RE: Form submission when successful controls contain characters outside the submission character set

I agree with Kuro.  If you want to be compatible with legacy servers
which you seem to want to, then you better encode the text in the
character set of the page or the form.  That is, in your example, 8859-1.

It might actually be nice for the browser to warn the
user when they attempt to type a character outside the 8859-1 set.
I am personally not a fan of software that lets you type in any characters
and then turns those characters into ??? when it sends them to the server.

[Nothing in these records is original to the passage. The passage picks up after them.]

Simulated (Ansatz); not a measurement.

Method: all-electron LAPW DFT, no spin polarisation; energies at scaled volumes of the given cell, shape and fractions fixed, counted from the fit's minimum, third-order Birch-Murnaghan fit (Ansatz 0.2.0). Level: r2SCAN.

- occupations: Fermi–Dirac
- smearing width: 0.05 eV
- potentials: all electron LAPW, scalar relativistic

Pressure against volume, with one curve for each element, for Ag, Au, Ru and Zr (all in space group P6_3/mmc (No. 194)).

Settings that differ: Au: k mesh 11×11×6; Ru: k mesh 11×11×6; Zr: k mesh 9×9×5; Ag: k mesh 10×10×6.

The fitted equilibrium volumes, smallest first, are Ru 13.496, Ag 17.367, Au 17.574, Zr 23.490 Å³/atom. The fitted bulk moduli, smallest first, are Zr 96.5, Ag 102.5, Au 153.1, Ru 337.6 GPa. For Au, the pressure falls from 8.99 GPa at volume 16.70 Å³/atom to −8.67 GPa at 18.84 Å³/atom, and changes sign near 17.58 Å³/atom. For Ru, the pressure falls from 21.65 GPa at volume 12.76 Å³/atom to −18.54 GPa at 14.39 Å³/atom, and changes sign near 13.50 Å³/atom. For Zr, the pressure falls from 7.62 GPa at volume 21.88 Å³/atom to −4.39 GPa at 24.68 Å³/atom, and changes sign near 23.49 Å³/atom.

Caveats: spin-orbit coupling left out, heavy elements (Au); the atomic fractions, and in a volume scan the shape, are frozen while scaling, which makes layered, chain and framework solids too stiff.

Unfortunately we have a lot of legacy web pages that use 8859-1 (which
at one point was considered a very "inclusive" character set).  Over
time, these web pages will be improved to use UTF-8 and these issues
will largely go away.  I don't think anyone expects Opera or Mozilla to
be able to compensate for the limitations of legacy servers and legacy
server side code.

The clear direction of the W3C to solve these character set issues is for
new web software to implement good support for UTF-8 and to encourage
web page authors to upgrade to UTF-8.

-Paul


-----Original Message-----
From: KUROSAKA Teruhiko [mailto:kuro@bhlab.com]
Sent: Thursday, September 11, 2003 9:38 AM
To: Ian Hickson
Cc: kuro@sonic.net; www-international@w3.org
Subject: Re: Form submission when successful controls contain characters
outside the submission character set



Ian,


 >>The browser can chose to send the input data in UTF-8, as Martin
 >>suggested already.
 >
 >
 > Unfortunately this is not a workable solution from three reasons:
 >
 >  * If there's an accept-charset attribute, it's wrong to violate it.
 >  * There's no standard way to include character set selection information
 >    in a GET request (for forms with method="get").
 >  * Most servers cannot handle UTF-8 when they expect ISO-8859-1.

I see.

In that case (accept-charset does not include Unicode charsets),
the best "solution" may be simply replace those
out-of-charset characters with a replacement character,
probably '?', on transmission.

If the form itself is written in ISO-8859-1 or any
other traditional charsets other than UTF-* or other Unicode based
charsets, and if accept-charset is not there or it does not
include UTF-8, the web app is probably not prepared to handle
those characters.  That is, even if we come up with a creative
way of transmitting these out-of-charset characters, that would not
solve the real problem: the web app doesn't handle out-of-charset
characters.  In other words, I would expect the fully internationalized
web apps to use UTF-8 for the form (or declare it can accept UTF-8
using accept-charset and use POST instead of GET), and to
interpret charset attribute in C-T header.

Do you have a particular use case where sending the
out-of-charset characters may be benefitial?

Regards,
--
T. "Kuro" Kurosaka, San Francisco, California

Received on Friday, 12 September 2003 07:36:13 UTC